Common Misconceptions About Wedding Photography

Common misconception about wedding photography

I still remember comments like:

"Must be nice to only work on weekends and not have a stressful job", when I told people I was a wedding photographer.

Or... a photographer I know mentioned that one of the guests from a wedding he was photographing asked what his real job was! Lol.


Say What? 😳


Maybe that's the case for a hobbyist, but when you're both a photographer and a business owner, you and I know things are quite different.


Here are the top 3 misconceptions about being a wedding photographer in my opinion. And for those of you who are just starting out, get ready for some inside scoop:

 

Myth #1: You only work weekends.

A wedding photography business owner ends up working way longer than a typical 40 hour week, especially if it’s a new start up. Although weddings do fall mostly on weekends, all the other work still needs to be done. Some of our responsibilities include:

  • Photographing

  • Editing

  • Designing

  • Website updates

  • Social media

  • Networking

  • Customer service

  • Marketing

  • Sales

  • Accounting

  • Project manager

  • Problem Solver

  • Just to name a few!


Myth #2: The only time you interact with booked clients is on their wedding day.

That might be true to a freelancer, but I personally am in constant contact with my clients from booking until after their wedding day.

Whether it be by:

  • Answering questions and offering advice along the way

  • Sharing wedding day guides designed for them

  • Working on their timeline together

  • Shooting engagement and boudoir sessions

  • Designing wedding albums

Giving clients an amazing experience is top priority to me.

 

Myth #3: Your fancy camera takes such beautiful photos!

Okay Boo, this one just makes me laugh! My response to that is normally: "Thanks, I taught it everything it knows". On a serious note, a 'fancy camera' is pretty much useless if you don't know how to use it to create beautiful images.

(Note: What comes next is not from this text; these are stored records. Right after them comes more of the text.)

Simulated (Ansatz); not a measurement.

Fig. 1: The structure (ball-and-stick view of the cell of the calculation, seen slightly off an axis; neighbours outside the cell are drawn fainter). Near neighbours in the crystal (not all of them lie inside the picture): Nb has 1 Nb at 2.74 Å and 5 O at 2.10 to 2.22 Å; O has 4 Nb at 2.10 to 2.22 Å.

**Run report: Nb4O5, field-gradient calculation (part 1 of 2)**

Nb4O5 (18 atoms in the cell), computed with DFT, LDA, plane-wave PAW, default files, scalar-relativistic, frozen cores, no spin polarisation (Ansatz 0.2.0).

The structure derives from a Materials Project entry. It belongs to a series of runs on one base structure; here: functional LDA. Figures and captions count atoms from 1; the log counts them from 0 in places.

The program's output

Understanding how to operate our cameras is imperative. That's when practicing comes into play. As creatives, we already have a good eye for composition, but also knowing how to direct and pose people, make them comfortable in front of the camera and have fun at the same time will set you apart!


So there it is, at least my take on it. Do you guys have anything else to add to the list of misconceptions about what we do? Let me hear your thoughts.